How to find the vector between two points given in spherical coordinates?

[azizlwl]

Homework Statement

Find the vector directed from (10,3π/4,π/6) to (5, π/4,π), where the endpoints are given in spherical
coordinates. Ans -9.660a_x, - 3a_y. + 10.61a_z

Homework Equations

a_z=rCosΦ

The Attempt at a Solution

a_z=10Cos(π/6) +5Cos(π) =13.6

My answer differs. Where did i go wrong?

 

[BvU]

Nice answer, but: how did you get it ? Please show the detailed steps you take.

 

[azizlwl]

Nice answer, but: how did you get it ? Please show the detailed steps you take.

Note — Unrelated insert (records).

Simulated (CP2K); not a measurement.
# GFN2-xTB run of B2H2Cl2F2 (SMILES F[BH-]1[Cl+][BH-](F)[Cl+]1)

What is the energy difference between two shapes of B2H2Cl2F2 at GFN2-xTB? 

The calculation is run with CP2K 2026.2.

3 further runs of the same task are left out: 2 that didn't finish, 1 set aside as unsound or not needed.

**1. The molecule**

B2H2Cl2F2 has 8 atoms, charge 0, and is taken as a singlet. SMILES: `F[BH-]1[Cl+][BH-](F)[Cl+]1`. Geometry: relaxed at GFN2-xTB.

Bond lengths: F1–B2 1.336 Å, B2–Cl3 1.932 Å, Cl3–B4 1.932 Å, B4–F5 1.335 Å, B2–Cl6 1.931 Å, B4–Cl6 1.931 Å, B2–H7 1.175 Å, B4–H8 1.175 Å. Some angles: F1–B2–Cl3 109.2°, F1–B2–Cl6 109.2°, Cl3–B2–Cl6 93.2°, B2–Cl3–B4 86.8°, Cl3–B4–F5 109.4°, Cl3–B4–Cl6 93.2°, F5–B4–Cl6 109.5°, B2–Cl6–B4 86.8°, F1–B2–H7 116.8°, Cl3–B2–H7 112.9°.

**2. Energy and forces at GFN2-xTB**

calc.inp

I'm not sure which answer you refer to. The answer is given in the book. I did only for z-axis in Cartesians coordinates. The answer from the book foe z-axis is 10.61 but my calculation, az=10Cos(π/6) +5Cos(π) =13.6

 

[BvU]

I'm not sure which answer you refer to

the only answer I see is the a_z. What did you do to get it ? (It looks to me you are adding z-coordinates)

 

[azizlwl]

Spherical coordinates
A= (10,3π/4,π/6)
B= (5, π/4,π),

X=rSinΦCosθ
Y=rSinΦSinθ
Z=rCosΦ
Cartesian coordinates
A=(-3.53, 3.53, 8.66)
B=(0 ,0, -5)

AB= B-A=(3.53, -3.53, -13.66)

 

[BvU]

Ah, I see. Not only the z coordinate answer differs !

You assume you are given $(r, \phi, \theta)$. The "usual" order may well be $(r, \theta, \phi)$. Eureka !

 

[BvU]

Turns out here is a set of two pictures that might explain why you and the book perceived differently !

 

[azizlwl]

Ah, I see. Not only the z coordinate answer differs !

You assume you are given $(r, \phi, \theta)$. The "usual" order may well be $(r, \theta, \phi)$. Eureka !

Thank you. Get the answer and know where's the error.

 

[Ray Vickson]

Homework Statement

Find the vector directed from (10,3π/4,π/6) to (5, π/4,π), where the endpoints are given in spherical
coordinates. Ans -9.660a_x, - 3a_y. + 10.61a_z

Homework Equations

a_z=rCosΦ

The Attempt at a Solution

a_z=10Cos(π/6) +5Cos(π) =13.6

My answer differs. Where did i go wrong?

Be careful: there are two common versions of spherical coordinates: see, eg., https://en.wikipedia.org/wiki/Spherical_coordinate_system . Which convention does your problem use?

Note added in edit: again, many of the replies did not appear on my screen until after I posted the current message. Posts # 6,7,8 were unavailable to me until after I hit the "enter" key. That keeps happening. Does anyone know why?